WE really should not be surprised, given how poor the UK Government Equalities Office‘s efforts on behalf of intersex people have been to date. Surveys promised to be intersex inclusive have been anything but, or have been inclusive only in the most token manner.
Now the inevitable has happened and the GEO’s Advancing transgender equality: a plan for action does not include intersex despite promises to the contrary.
Setting up to fail – including intersex in what it is not
Over the last year, GEO officers have been promising to fully and equally include intersex in their transgender research efforts. We have pointed out the very obvious pitfall of including intersex in something that it quite clearly is not – transgender. How on earth are intersex people supposed to know that the only means we have of being included in GEO research is via surveys that are apparently nothing to do with us? Then when the surveys appear, and make a dog’s dinner of intersex inclusion yet again, we point that out and GEO officers say they will do better next time.

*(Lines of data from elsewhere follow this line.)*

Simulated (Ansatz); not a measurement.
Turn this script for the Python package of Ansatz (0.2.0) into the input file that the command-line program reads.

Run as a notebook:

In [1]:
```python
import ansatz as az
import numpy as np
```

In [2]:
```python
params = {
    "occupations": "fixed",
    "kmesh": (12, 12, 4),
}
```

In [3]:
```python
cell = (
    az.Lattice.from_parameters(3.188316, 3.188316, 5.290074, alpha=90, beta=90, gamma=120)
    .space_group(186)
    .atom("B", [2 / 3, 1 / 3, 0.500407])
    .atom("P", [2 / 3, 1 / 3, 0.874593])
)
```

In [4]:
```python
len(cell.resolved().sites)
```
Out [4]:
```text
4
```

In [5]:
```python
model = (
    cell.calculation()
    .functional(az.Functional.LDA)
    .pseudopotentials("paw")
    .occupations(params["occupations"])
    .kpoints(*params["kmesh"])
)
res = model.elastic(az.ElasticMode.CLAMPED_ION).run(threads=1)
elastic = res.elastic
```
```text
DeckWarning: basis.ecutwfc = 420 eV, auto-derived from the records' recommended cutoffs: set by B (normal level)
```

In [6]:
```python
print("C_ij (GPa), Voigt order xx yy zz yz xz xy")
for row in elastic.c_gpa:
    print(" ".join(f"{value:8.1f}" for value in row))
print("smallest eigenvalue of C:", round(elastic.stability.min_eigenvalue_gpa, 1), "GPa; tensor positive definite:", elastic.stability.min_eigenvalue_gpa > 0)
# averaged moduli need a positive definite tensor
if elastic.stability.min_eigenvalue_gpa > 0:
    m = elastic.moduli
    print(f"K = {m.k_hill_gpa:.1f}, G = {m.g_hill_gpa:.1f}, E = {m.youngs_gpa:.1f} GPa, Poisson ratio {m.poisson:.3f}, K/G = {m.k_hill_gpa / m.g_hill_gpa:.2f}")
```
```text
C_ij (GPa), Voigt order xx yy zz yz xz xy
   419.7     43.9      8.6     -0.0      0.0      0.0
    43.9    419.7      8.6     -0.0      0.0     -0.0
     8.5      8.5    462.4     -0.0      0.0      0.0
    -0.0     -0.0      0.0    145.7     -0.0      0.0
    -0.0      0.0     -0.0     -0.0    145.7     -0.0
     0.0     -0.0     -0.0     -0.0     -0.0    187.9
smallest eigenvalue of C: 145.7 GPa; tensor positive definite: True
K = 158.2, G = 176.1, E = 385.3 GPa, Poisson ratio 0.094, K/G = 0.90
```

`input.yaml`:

You would think the GEO would simply research and report on intersex as intersex and independently of transgender whilst part of an overall LGBTI program, but they seem stuck on an “LGB&T” only strategy and have left I for intersex in the wilderness. Each time a survey appears they only seem to inform transgender people and organizations, not intersex people and organizations, hoping that the trans people will somehow spread the news a bit further. If the GEO really wants to publicize their research efforts to all intersex people who might want to take part, they would be well advised to advertise outside the trans community.
Intersex people, as we constantly remind everyone, are some 4% of the human population and we exist in all strata of society, in all nations of the world, and not within some kind of “LGB&T”-style ghetto.
The GEO says it understands about intersex
We have been told that officers of the GEO do, indeed, understand that intersex is not somehow transgender and do indeed understand that intersex people need equality, human rights and protection against discrimination just as “LGB&T” people do. But we suspect that, given the GEO’s adoption of the odd intersex-excluding “LGB&T” construct, intersex people are left out in the cold by default.
Would that it were otherwise. What we are seeing with the UK’s entrenched intersex inequality is an echo of the same thing we have seen here. It is far harder to legislate for “LGB&T” people’s equality and then go back for intersex people than it is to legislate for all of LGBTI equality at the very same time, in one big hit. The “back of the bus”, “we’ll come back for you” and “trickle down” theories are little more than Big Lies designed to mollify us until reality dawns.
Hoping for better
We had hoped for better from this government after the mess their New Labor predecessors made when they refused to include intersex people in equality consultations altogether. We hope that we will not continue to be so disappointed and that intersex people in the UK will begin to make some of the same gains that we in Australia have, with more coming soon.